The blazes, which firefighters say were most likely caused deliberately, raged near Deir al-Qamar on Tuesday, an ancient Christian town and Unesco world heritage site.
One resident, resident Joseph al-Itr, said: "Most of Deir al-Qamar is engulfed in thick, black smoke.
"There's not one wooded area left. Some villas are ablaze, cars are burnt, the phone and electricity lines are burnt."
Brigadier-General Darweesh Hobeika, the head of the Lebanese Civil Defence, said that about 85 fires started on Tuesday and 118 on Monday.
The fires are estimated to have destroyed about 100 hectares of woodland.

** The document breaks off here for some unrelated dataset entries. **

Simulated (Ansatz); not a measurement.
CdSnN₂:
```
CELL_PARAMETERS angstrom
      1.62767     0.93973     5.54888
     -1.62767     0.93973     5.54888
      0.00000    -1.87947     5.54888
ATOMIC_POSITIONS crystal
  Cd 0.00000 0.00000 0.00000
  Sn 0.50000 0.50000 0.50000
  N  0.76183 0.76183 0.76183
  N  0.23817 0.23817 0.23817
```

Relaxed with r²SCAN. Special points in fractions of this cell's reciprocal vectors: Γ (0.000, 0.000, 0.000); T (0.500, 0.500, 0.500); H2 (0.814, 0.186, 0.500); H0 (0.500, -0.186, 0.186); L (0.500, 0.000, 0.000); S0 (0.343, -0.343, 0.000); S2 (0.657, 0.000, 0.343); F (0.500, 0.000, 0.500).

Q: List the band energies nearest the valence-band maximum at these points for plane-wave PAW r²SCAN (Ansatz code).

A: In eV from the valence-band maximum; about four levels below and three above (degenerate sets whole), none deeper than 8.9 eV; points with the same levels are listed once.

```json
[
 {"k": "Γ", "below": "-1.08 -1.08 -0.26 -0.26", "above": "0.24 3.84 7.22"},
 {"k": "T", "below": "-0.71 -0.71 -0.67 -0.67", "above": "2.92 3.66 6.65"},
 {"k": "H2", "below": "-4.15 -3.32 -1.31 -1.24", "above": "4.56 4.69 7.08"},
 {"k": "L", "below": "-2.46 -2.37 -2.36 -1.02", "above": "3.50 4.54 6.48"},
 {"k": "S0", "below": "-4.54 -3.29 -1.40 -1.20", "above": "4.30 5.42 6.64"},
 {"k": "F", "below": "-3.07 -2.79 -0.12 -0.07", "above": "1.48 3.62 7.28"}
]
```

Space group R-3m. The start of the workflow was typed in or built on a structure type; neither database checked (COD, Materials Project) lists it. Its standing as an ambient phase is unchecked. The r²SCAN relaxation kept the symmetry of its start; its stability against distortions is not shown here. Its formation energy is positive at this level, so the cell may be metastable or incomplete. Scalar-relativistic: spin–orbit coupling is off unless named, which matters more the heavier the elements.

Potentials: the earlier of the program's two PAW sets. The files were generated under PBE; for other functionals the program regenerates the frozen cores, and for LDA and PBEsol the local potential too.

"It's a 95 per cent possibility that the fires were caused intentionally by people trying to obtain charcoal as a cheaper substitute for fuel," Hobeika said.
Countrywide destruction
A source at the civil defence ministry said between 60 and 70 per cent of the fires had been contained, but that some were still out of control in Rashayya in the eastern Bekaa Valley and Barouk in the southeastern Shouf region.
Television footage showed several burned-out cars on roads in the Shouf region and smoke billowing from thick forests.
The Deir al-Qamar's deputy governor said the fires were an environmental disaster.
Big fires were also reported in the northern region of Akkar and several in the Metn area northeast of Beirut.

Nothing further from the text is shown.